President Uhuru Kenyatta on 24th August 2016 signed into law a bill that caps interest rates for bank lending and deposits. The bill dropped lending rates to 15 per cent in reference to the 10.5 per cent key lending rate. The current commercial bank lending rates average 20 per cent with others to the highs of up to 24 per cent depending on the risks involved. Following the decision, Shares in Kenyan banks suffered their worst falls in years as investors reacted to President Uhuru Kenyatta’s unexpected decision to sign legislation capping interest rates on loans and deposits. KCB, fell 9.9 per cent, its biggest decline in 13 years, to Ks29.50, the lowest level in almost four years. The Co-operative Bank fell 10 per cent, its biggest fall ever, to Ks11.95 shillings and Barclays Kenya fell 8.75 per cent to Ks8.85 during the same week.
The law has been seen as an effort by the law makers to introduce consumer protection measures and to reduce the discretion of the banking and financial institutions in interest charged for loans .As a property investor in Kenya, what does the bill therefore mean for you?

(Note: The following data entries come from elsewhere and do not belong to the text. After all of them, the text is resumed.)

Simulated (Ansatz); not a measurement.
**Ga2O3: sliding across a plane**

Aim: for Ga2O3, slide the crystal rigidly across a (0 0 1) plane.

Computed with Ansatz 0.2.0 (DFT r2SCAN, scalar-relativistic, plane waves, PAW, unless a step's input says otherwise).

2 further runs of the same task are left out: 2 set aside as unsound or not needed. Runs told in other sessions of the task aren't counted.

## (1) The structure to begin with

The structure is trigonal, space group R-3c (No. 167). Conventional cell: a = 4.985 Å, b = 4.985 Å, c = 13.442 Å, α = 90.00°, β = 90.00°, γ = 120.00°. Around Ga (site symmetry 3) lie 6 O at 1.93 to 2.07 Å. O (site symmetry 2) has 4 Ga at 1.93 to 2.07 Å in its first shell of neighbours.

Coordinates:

Section 31A of the Banking Act requires a financial institution that will provide loans for your development project to explain to you the interest rate charges and duration of payment. This will equip you with the knowledge you require to decide on whether you can afford to take up the loan in the first place based on the fact that you will now have an accurate view of you obligations and the terms of borrowing. As a developer, this knowledge will also come in handy when you need to compare loan offers across several banks before settling on a particular institution. This transparency is said to go a long way in restoring the trust of the “common mwananchi” to the banks, which has been declining in the past following the collapse of banking institutions like Imperial Bank and receivership of Chase Bank.
Section 33B (1) (a) of the Act enables you as a real estate developer seeking a loan, to predict the possible maximum interest on a loan you want to take using the base rate, as would be declared by the Central Bank at the time of lending. This act restricts banking and financial institutions from setting their own interest rates for loans. The Act specifically states that no banking institution should issue a loan and charge an interest rate that is more than 4 percentage points above a base rate set by the Central Bank of Kenya. This therefore means that banks will no longer have different rates for different borrowers, therefore providing predictability.
The law also calls for criminal punishment to violations of the Banking Amendments Act of 2015 for both the borrower and the banking institution. Criminal sanctions are attached to banks in case of prohibition of this law. The law states that a person who enters into an agreement or arrangement to borrow or lend at an interest rate in excess of that prescribed and any contravention of the provisions commits an offence which is punishable by a fine of not less than KES 1 million and/or imprisonment for a term of not less than 1 year.
The Bill has however received opposition from The Kenya Bankers Association with banks saying that such a cap would force them to stop lending to high-risk borrowers. The body further illustrates that there will be no free movement and pricing of labor, capital, goods and services, otherwise referred to as free markets, which usually tends to be strongly correlated with stronger economic growth and prosperity. They further argued that the bill will cripple small and medium enterprises (SMEs) which depend on financial support from banks resulting in interrupted enterprise development, poor performance and unemployment.
Analysts have however said they would only be able to determine the longer term impact on the industry once the central bank publishes details of how the bill would be implemented and whether existing loans would be affected.